Skip to content

Working with Kedro: Setup#

Kedro is a popular open-source project that helps standardize ML workflows. The Kedro-Neptune plugin adds a powerful and flexible UI on top of your Kedro pipelines:

  • Browse, filter, and sort your model training runs.
  • Compare nodes and pipelines on metrics and visual node outputs.
  • Display pipeline metadata, including:
    • Learning curves for metrics, plots, and images.
    • Rich media, such as video and audio.
    • Interactive visualizations from Plotly, Altair, or Bokeh.

The Kedro-Neptune plugin supports distributed pipeline execution. It works in Kedro setups that use orchestrators, such as Airflow or Kubeflow.

Kedro pipeline metadata visualized in Neptune

See Kedro example in Neptune  Code examples 

Related

Before you start#

Installing the Kedro-Neptune plugin#

On the command line or in a terminal app, such as Command Prompt, enter the following:

pip install kedro-neptune
conda install -c conda-forge kedro-neptune

Setup and logging example#

  1. Create a Kedro project from the pandas-iris starter.

    1. To create a Kedro starter project, enter the following on the command line or in a terminal app:

      kedro new --starter=pandas-iris
      

      For detailed instructions, see the Kedro docs .

    2. Follow the instructions and choose a name for your Kedro project.

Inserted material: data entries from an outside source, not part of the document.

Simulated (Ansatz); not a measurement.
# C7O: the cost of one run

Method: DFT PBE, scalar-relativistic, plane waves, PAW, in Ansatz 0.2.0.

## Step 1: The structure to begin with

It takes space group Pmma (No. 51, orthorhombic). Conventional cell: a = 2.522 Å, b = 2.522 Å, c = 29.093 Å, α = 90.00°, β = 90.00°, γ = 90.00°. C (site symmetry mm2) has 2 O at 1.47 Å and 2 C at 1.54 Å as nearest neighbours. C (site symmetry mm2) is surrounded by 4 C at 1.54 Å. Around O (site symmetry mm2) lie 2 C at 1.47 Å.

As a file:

    3. Navigate to your new Kedro project directory.
    Example structure
    My-Kedro-Project    # Parent directory of the template
    ├── conf            # Project configuration files
    ├── data            # Local project data (not committed to version control)
    ├── docs            # Project documentation
    ├── logs            # Project output logs (not committed to version control)
    ├── notebooks       # Project-related Jupyter notebooks (can be used for experimental code before moving the code to src)
    ├── README.md       # Project README
    ├── setup.cfg       # Configuration options for 'pytest' when doing 'kedro test' and for the 'isort' utility when doing 'kedro lint'
    ├── src             # Project source code
        ├── pipelines   
            ├── data_science
                ├── nodes.py
                ├── pipelines.py
                └── ...
    

    In this example, we'll use the nodes.py and pipelines.py files.

  2. Initialize the Kedro-Neptune plugin.

    1. In your Kedro project directory, enter the command:

      kedro neptune init
      
    2. You are prompted for your API token.

      • If you've saved it to the NEPTUNE_API_TOKEN environment variable (recommended), just press Enter without typing anything.
      • If you've set your Neptune API token to a different environment variable, enter that instead. For example, MY_SPECIAL_NEPTUNE_TOKEN_VARIABLE.
      • You can also copy and enter your Neptune API token directly (not recommended).
    3. You are prompted for a Neptune project name.

      • If you've saved it to the NEPTUNE_PROJECT environment variable (recommended), just press Enter without typing anything.
      • If you've set your Neptune API token to a different environment variable, enter that instead. For example, MY_SPECIAL_NEPTUNE_PROJECT_VARIABLE.
      • You can also enter your Neptune project name in the form workspace-name/project-name. If you're not sure about the full name, go to the project settings in the Neptune app.

    If everything was set up correctly...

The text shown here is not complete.